I suspect that on first blush many readers will not be too offended by this function. However it contains several things that are pet peeves of mine. I’ve listed them in the order that they occur in the function

  1. As with most of the code, I found the function header to be almost useless. Having read it multiple times and also having looked at the code, I’m still not really clear what the purpose of this function is other than to provide access to some of the parameters of the structure UsbDevCtrl.
  2. This function does nothing more than switch on a parameter and return a value. As I outlined in this post, IMHO one should use multiple simple functions rather than one large function such as this. The resulting code is smaller, faster and the purpose of each function is much clearer. It also avoids the problem that is discussed in point 7 below.
  3. The author has used the variable name ‘Type’. While I know this is legal and it may even be somewhat meaningful in this case, I find the idea of using ‘Type’ as a variable name just plain confusing.
  4. The function contains no-less than nine return statements. Most coding standards require that a function have a single exit point. I have to admit that if you’d asked me ten years ago whether I thought this was a good idea I’d have probably equivocated. However in recent years I have really made an effort to ensure that all my functions have a single exit point – and I have found it has improved my code a lot. Of course there are the odd cases where it really is unavoidable. However in this case, maintaining a single exit point would have been trivial.
  5. The argument to the return statement is in parentheses. This seems to be a popular construct, which I simply do not understand. What benefit do the parentheses confer? To those that ask what harm are they doing, then I would suggest that they make the code harder to read.
  6. The switch statement has no default clause. Yes, one will fall through to the last return statement – but it’s a sloppy way of handling it.
  7. The pièce de résistance is of course the cast of -1 to an unsigned integer. The function is declared as returning an unsigned integer – but in one case it returns a signed integer that is cast to unsigned. I’m sure that you will not be surprised to hear that none of the functions that call UsbCoreReq() check to see if “-1” has been returned.

I don’t think this example is quite as horrific as some of the others I have highlighted – but it’s still pretty bad. As always your comments make this interesting!

Setting a bad example – part 4

Monday, August 9th, 2010 Nigel Jones

This is the fourth part in a series of  articles in which I’m ‘highlighting’ what I consider to be lousy code provided by IAR in their NXP LPC1764 development kit. This example is taken from the VirtualCom project but can be found in almost all of the projects.

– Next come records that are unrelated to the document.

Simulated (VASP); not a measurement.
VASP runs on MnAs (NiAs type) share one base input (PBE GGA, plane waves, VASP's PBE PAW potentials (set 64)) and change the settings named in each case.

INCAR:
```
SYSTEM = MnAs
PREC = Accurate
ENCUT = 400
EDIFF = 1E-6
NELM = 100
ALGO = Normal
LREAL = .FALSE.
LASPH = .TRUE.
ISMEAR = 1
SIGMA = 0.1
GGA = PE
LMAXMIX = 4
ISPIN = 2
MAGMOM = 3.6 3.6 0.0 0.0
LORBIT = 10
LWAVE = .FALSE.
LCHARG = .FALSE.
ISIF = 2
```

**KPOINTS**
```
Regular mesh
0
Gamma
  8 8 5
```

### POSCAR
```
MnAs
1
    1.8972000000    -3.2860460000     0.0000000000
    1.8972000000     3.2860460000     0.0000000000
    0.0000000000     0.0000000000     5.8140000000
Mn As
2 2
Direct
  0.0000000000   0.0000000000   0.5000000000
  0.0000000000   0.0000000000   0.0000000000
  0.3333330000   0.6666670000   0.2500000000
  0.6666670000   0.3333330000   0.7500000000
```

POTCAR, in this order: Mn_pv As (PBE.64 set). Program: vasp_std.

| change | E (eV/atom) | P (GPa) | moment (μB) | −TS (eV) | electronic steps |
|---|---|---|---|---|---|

This code excerpt is taken from a file ‘Terminal_18_24x12.c”.

/*************************************************************************
 *
 *    Used with ICCARM and AARM.
 *
 *    (c) Copyright IAR Systems 2006
 *
 *    File name   : Terminal_18_24x12.c
 *    Description : Font Terminal 18 (24x12)
 *
 *    History :
 *    1. Date        : December 2, 2006
 *       Author      : Stanimir Bonev
 *       Description : Create
 *
 *    $Revision: 28532 $
 **************************************************************************/
#include "drv_glcd.h"

static const unsigned char TextStream [] = {
 0x00, 0x00, 0x00, 0x00, 0x00, 0x00, 0x00, 0x00,
 0x00, 0x00, 0x00, 0x00, 0x00, 0x00, 0x00, 0x00,

... One thousand five hundred and thirty+ more lines of data without a comment

0x00, 0x00, 0x00, 0x00, 0x00, 0x00, 0x00, 0x00,
 0x00, 0x00, 0x00, 0x00, 0x00, 0x00, 0x00, 0x00
};

FontType_t Terminal_18_24_12 =
{
 12,
 24,
 0,
 255,
 (pInt8U)TextStream,
 "Terminal 18 (24x12)"
};

Other than the header shown above, there is not a single comment in a 1566 line file. To help complete the picture, here is the excerpt from the header file drv_glcd.h which defines the data type FontType_t.

typedef struct _FontType_t {
 Int32U H_Size;
 Int32U V_Size;
 Int32U CharacterOffset;
 Int32U CharactersNuber;
 pInt8U pFontStream;
 pInt8U pFontDesc;
} FontType_t, *pFontType_t;

I have not omitted the comments – there just aren’t any.

Now it’s reasonably clear that this file is used to define a font. To illustrate my complaint with this file, I will pose what I consider to be a quite reasonable situation.

The sales department comes to engineering and says “90% of our sales for this product are in Germany. We have received complaints from Germany that the digit seven is rendered incorrectly – can you please correct it?” (For those of you that don’t know, in Germany a ‘7’ is usually rendered with a  horizontal bar through the body. I would demonstrate it – but I can’t within the limitations of my editing environment).

Now the question is, how big a job should this be – and how big a job will it actually be based upon how the font has been implemented? I will let you the reader decide the answer to the first question. To the second question however, I will suggest an answer of days. The reason is that before I can possibly make the change I have to get the following questions answered:

  1. How is TextStream[] indexed? It’s likely by ASCII number – but who knows for sure?
  2. Just how many bytes are there per character?
  3. How do the bytes map onto the character – by row or by column and do they start at the bottom, the top, the left or the right?
  4. What about italics and bold? Are they included in this font definition or not? If not, is there a separate file that defines them, or is it done algorithmically?
  5. Is there a German style ‘7’ already in the font map that I could just use?

All of these questions could have and should have been answered in the font file. If it was me, I would have done it via a combination of coding changes and comments. For example I might have done something like this:

static const unsigned char TextStream [N_TYPES][N_CHARS][FONT_SIZE_IN_BYTES] =
{
 /* Start of standard fonts (c.f. bold and italic) */
 {
  /*  Character 0. This is the nul character and is non-printing.
  Appears so as to make indexing into TextStream[][] easy */
  {
    0x00, 0x00, 0x00, 0x00, 0x00, 0x00, 0x00, 0x00,
    0x00, 0x00, 0x00, 0x00, 0x00, 0x00, 0x00, 0x00,
    ...

Would this have been a lot of work up-front? Absolutely. However compared to what the poor sod that has to maintain the font has to go through, it would have been time well spent. Unfortunately the industry seems to measure productivity based on how quickly code is written – and not on how easy it is to maintain. I for one would like to see it changed!